Any cumulative loss previously recognised in other comprehensive income was transferred to the income statement once
an impairment was considered to have occurred.
During the 2007 fiscal year, the Company acquired 25.2% of Aer Lingus. The Company increased its interest to
29.3% during the 2008 fiscal year, and to 29.8% during the 2009 fiscal year at a total aggregate cost of €407.2 million.
In 2006 and 2012, Ryanair made offers to acquire the entire share capital of Aer Lingus, but both of these offers
were prohibited by the European Commission on competition grounds. In addition, from 2010 to 2013 the U.K.

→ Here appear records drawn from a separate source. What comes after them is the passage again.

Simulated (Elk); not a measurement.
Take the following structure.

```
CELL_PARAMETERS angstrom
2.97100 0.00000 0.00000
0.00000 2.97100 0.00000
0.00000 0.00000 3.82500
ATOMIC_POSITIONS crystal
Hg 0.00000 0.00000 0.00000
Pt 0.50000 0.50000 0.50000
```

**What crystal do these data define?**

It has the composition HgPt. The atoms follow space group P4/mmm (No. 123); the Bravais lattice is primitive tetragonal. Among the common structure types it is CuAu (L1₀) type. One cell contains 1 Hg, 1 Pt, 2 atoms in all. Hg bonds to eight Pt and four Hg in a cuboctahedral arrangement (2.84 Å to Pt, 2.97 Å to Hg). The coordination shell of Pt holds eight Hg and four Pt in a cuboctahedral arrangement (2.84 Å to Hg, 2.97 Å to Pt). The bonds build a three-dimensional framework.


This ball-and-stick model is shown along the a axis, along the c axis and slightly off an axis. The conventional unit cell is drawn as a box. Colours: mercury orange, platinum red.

competition authority investigated Ryanair’s minority stake in Aer Lingus. On August 28, 2013, it issued its decision in
which it found that Ryanair’s shareholding “gave it the ability to exercise material influence over Aer Lingus” and “had
led or may be expected to lead to a substantial lessening of competition in the markets for air passenger services between
Great Britain and Ireland”, and ordered Ryanair to reduce its shareholding in Aer Lingus to no more than five percent of
Aer Lingus’ issued ordinary shares. Ryanair appealed this decision on procedural and substantive grounds, but withdrew
the appeal in September 28, 2015, following the sale of its stake in Aer Lingus on September 1, 2015.
On June 19, 2015 IAG issued a formal offer for Aer Lingus Group plc. The offer, which was recommended by
the Board of Aer Lingus Group plc, consisted of cash consideration of €2.50 per ordinary share plus a 0.05 ordinary
dividend (already paid in May 2015). On July 10, 2015 Ryanair confirmed that the Board of Ryanair Holdings plc voted
unanimously to accept the IAG offer for Ryanair’s 29.8% shareholding in Aer Lingus Group plc, subject to that offer
receiving merger clearance from the European Commission which was subsequently granted on July 15, 2015. On
September 1, 2015 the Company received total consideration of €398.1 million for the sale of its stake in Aer Lingus.
5. Derivative financial instruments
The Audit Committee of the Board of Directors has responsibility for monitoring the treasury policies and
objectives of the Company, which include controls over the procedures used to manage the main financial risks arising
from the Company’s operations. Such risks comprise commodity price, foreign exchange and interest rate risks. The
Company uses financial instruments to manage exposures arising from these risks. These instruments include borrowings,
cash deposits and derivatives (principally jet fuel derivatives, interest rate swaps, cross-currency interest rate swaps and
forward foreign exchange contracts). It is the Company’s policy that no speculative trading in financial instruments takes
place.
The Company’s historical fuel risk management policy has been to hedge between 70% and 90% of the forecast
rolling annual volumes required to ensure that the future cost per gallon of fuel is locked in. This policy was adopted to
prevent the Company being exposed, in the short term, to adverse movements in global jet fuel prices. However, when
deemed to be in the best interests of the Company, it may deviate from this policy. At March 31, 2016, the Company had
hedged approximately 95% (2015; 90%, 2014; 90%) of its estimated fuel exposure for the next fiscal year and hedged
approximately 38% of its estimated fuel exposure for fiscal 2018.